By Shyamon Jayasinghe –
“What yahapalanaya essential aims at is to establish systems so that individual politicians and ordinary citizens are impelled to fall in line. Anyone who violates the laws of the land is automatically booked and hooked by the steel hand of the system.”
Cheers To Chief Justice Dep!
We saw His Excellency Priyasad Dep come, and now we see the latter going on retirement. The fact that a judge cannot get an extension is also sacrosanct; because if that was permitted it could lead to abuse, with judges giving decisions with a view to seeking extension. Justice Dep gave inspired leadership to the paramount doctrine of independence of the judiciary. The judiciary is the pinnacle of good governance that is known as yahapalanaya. Justice Dep leaves his position with the patriotic and ethical satisfaction of having helped to develop a strong system of good governance in his country. All praise to him!

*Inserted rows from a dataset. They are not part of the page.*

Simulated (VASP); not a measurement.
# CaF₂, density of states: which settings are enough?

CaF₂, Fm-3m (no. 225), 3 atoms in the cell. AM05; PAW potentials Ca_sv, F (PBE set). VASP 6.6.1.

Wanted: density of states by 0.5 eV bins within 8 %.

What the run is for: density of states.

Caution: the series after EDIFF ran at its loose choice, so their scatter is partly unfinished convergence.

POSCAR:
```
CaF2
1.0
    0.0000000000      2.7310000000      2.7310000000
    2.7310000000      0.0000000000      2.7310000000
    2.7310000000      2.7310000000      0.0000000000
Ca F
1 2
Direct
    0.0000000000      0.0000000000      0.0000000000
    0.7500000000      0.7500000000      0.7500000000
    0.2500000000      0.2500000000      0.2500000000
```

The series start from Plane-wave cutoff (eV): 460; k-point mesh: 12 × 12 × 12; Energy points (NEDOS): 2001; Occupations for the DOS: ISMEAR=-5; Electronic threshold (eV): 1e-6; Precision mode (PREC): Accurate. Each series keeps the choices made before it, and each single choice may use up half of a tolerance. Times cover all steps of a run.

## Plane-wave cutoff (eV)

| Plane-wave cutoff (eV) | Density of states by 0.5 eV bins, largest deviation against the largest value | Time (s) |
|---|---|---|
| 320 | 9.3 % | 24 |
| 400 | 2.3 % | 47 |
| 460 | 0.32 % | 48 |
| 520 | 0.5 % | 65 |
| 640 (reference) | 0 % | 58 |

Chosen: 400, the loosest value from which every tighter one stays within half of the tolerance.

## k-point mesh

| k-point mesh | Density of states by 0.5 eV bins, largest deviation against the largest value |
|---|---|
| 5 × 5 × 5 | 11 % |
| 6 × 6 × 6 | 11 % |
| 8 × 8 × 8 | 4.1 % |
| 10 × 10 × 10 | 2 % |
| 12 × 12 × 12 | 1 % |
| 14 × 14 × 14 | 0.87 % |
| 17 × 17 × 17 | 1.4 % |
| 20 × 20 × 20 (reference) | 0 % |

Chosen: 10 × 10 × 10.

What yahapalanaya essential aims at is to establish systems so that individual politicians and ordinary citizens are impelled to fall in line. Anyone who violates the laws of the land is automatically booked and hooked by the steel hand of the system. You touch a hot oven with the naked hand and you will burn your hand. In the same way, you offend the law and you get into trouble as a matter of course irrespective of your personal standing. This is the system working. In this way, once the system is established the government need not have to depend on well behaved persons to ensure required outcomes.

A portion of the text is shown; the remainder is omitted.